Is It an Bullet? A Robot? No, It’s a Balloon Gondola!
Posted by Laurie Frost on July 21, 2009
credit for all photos/illustrations in this post: United States Air Force. [Explanation of public domain status.]
How would you like to spend 32 hours in this thing, 101,516 feet above the ground, suspended from a plastic balloon? That’s how by Maj. David Simons spent August 19-20, 1957, during one of the three flights conducted as part of the US Air Force’s MANHIGH program, designed
to obtain scientific data on the behavior of a balloon in an environment above 99 percent of the earth’s atmosphere. It also investigated cosmic rays and their effects on humans….

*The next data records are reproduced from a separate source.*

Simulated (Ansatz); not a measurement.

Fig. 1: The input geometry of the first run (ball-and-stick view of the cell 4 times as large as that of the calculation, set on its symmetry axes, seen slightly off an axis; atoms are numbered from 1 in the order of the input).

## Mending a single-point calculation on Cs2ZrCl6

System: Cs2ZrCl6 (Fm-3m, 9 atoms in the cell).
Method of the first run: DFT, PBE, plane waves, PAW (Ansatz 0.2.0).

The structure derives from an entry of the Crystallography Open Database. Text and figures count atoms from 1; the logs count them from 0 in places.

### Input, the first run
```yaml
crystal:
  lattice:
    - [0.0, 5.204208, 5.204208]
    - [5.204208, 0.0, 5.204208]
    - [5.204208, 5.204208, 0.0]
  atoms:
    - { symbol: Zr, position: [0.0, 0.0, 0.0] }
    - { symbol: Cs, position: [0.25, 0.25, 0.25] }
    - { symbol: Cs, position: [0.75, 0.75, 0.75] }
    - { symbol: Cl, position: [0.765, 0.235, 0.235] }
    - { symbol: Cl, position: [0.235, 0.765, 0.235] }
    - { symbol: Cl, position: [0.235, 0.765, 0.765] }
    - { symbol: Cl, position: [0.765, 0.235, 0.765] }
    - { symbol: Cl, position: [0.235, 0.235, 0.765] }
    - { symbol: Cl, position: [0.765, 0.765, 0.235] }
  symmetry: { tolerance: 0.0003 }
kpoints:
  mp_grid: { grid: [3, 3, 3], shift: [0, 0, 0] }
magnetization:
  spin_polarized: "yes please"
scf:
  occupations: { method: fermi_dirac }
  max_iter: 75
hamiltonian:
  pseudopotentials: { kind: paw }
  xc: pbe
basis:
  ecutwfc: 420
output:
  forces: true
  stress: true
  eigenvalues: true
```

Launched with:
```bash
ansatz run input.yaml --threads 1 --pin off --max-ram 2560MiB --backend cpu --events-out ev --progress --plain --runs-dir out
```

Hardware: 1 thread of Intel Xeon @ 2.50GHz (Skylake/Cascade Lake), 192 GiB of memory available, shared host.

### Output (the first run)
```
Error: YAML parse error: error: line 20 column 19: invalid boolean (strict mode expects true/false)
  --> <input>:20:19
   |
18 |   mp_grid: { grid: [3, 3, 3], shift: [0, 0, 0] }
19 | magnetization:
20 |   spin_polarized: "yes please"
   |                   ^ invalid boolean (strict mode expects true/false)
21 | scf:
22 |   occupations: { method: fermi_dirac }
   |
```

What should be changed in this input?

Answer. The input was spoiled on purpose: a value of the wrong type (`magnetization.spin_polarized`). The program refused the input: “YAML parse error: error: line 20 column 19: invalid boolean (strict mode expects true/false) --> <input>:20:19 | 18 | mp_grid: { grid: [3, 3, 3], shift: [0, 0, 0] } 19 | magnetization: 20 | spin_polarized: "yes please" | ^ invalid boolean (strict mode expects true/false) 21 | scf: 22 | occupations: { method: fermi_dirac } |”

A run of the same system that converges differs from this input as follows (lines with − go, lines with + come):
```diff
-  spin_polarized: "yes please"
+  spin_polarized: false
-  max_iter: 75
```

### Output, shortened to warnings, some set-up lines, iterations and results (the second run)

During the MANHIGH II flight, Maj. Simons flew the pressurized capsule on display on a 32-hour flight to 101,516 feet, thereby establishing an altitude record for manned balloons. Including the pilot and scientific equipment, the gondola weighed 1,648 pounds. At maximum altitude, the plastic balloon expanded to a diameter of 200 feet with a volume in excess of 3,000,000 cubic feet. PROJECT MANHIGH provided important information about the effects of high-altitude flight on humans in small capsules like those that would be flown in space.
Not a lot of amenities on this 32-hour flight. The photograph [below] of the control panel on the gondola’s interior makes the chamber seem spacious, compared to the artist’s illustration [above].
And finally, a picture of the balloon and gondola photographed by the Air Force seconds after launch. According to the caption of the online exhibit of MANHIGH, “as the balloon climbed, the outside air pressure decreased, and the gas within the balloon expanded to fill the envelope.”
The MANHIGH gondola is on display in theMissile and Space Gallery of the National Museum of the US Air Force near Dayton, Ohio. Also on display is the Stargazer gondola. The Stargazer Project (1959-1962), developed to allow high altitude astronomical observations, also
provided valuable information relative to the development of pressure suits and associated life support systems during an extended period on the edge of space.
The balloon that supported the Stargazer capsule was a 280-foot diameter sphere of mylar film; however, at launch only a comparatively small bubble of helium gas occupied the top of the balloon with the remainder of the balloon envelope dangling beneath. As the balloon rose, the gas expanded, filling the balloon until at maximum altitude, it was completely filled and reshaped the envelope into a sphere. The gondola was supported below the balloon on a cable giving a total height at takeoff of approximately 400 feet.
A replica of the gondola used in Project Excelsior is on display at the museum. This project (1958-1960) investigated parachute escapes at high altitudes:
As Project Excelsior did not have the resources to use high performance aircraft to test the new escape system, a balloon gondola was designed and built by the skilled staff at Wright Field to carry the pilot to the desired altitudes for the tests. The balloon held nearly 3 million cubic feet of helium to lift the open gondola high into the stratosphere.
On the third and last jump in Excelsior III on Aug. 16, 1960, Capt. [Joseph W.] Kittinger jumped from a height of 102,800 feet, almost 20 miles above the earth. With only the small stabilizing chute deployed, Capt. Kittinger fell for 4 minutes, 36 seconds. He experienced temperatures as low as minus 94 degrees Fahrenheit and a maximum speed of 614 miles per hour, exceeding the speed of sound. The 28-foot main parachute did not open until Capt. Kittinger reached the much thicker atmosphere at 17,500 feet. Capt. Kittinger safely landed in the New Mexico desert after a 13 minute, 45 second descent.
Excelsior balloon launch in New Mexico.